Tuesday, February 18, 2014

True Colors

You may know the person I speak of. She is your friend, your ally, your accomplice, your other half. She is your enemy, your bruised ego, your aching heart, your tears and sorrow. Her words are your words, her expression and beauty a mirror of your own, her soul a twin flame lighting the darkness of the world. 

I've known her all my life. She's known me at my worst and at my best. I can't say I've always appreciated the bond we shared but somehow, I knew this love was unlike any other I would ever experience, a blessing and treasured gift. She's grown to be someone I admire more than anyone else, for her strength, her courage, her resiliency, a free spirit soaring in the breeze and turbulence that is life. 

You may know her by another name, but she is one and the same. A sister to share the blood of your ancestors pumping through the web of veins, a common link between the generations. Her life is no mistake, as yours is no accident either. As sisters, you share an unmistakable, undeniable love unlike anything else. 
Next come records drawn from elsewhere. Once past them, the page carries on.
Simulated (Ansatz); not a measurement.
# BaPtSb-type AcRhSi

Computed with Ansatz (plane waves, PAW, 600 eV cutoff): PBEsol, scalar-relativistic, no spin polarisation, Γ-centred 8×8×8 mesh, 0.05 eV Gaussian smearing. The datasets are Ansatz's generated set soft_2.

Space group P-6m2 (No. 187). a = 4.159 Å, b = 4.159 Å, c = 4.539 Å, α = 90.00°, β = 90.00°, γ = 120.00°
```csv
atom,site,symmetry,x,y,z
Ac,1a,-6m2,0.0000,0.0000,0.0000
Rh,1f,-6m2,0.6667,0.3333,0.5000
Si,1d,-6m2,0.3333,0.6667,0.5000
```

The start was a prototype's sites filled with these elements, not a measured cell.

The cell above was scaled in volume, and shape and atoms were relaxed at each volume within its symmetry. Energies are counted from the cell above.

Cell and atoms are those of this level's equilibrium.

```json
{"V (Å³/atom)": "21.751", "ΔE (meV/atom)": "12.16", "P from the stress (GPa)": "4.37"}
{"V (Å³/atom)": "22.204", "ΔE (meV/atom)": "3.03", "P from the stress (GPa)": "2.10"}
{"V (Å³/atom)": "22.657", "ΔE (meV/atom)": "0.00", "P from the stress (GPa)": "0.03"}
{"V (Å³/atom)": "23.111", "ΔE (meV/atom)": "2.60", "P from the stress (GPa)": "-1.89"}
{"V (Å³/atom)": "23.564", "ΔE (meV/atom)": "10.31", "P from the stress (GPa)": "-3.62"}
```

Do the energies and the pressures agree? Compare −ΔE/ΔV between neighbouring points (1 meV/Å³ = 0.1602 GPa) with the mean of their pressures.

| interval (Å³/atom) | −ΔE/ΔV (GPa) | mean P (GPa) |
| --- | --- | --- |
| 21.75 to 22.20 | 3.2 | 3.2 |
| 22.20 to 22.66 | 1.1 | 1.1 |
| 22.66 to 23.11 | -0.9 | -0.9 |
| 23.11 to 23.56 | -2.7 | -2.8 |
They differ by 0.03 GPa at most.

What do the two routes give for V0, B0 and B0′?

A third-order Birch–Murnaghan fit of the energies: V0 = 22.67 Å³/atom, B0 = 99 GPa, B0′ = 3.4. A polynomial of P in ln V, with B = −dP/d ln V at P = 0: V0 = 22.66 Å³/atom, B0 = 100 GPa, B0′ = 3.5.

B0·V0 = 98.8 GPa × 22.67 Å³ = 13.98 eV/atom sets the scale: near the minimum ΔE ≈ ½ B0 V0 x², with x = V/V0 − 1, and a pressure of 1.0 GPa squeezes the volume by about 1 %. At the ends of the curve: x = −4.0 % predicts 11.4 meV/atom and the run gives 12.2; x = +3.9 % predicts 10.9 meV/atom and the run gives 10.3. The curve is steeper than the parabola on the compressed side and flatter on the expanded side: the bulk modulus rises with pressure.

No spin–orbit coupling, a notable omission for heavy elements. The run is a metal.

My sister is someone who loves with her whole heart, a courageous soul fighting for who and what she loves. With the beautiful words etched on her body, she has intended herself for a life of love, a path we all seek. Inscribed in Spanish, the words marked among images and designs of the night sky read: 

         
       "Haz lo que amas y ama lo que haces." 
                            Do what you love and love what you do.


A journey we all seek, to live the life we love. I find myself mulling over the concept of love and passion in terms of living out my life purpose, whatever that may be. Working at a group home with kids with special needs, I am beginning to grasp the possibility of finding my niche, my passion.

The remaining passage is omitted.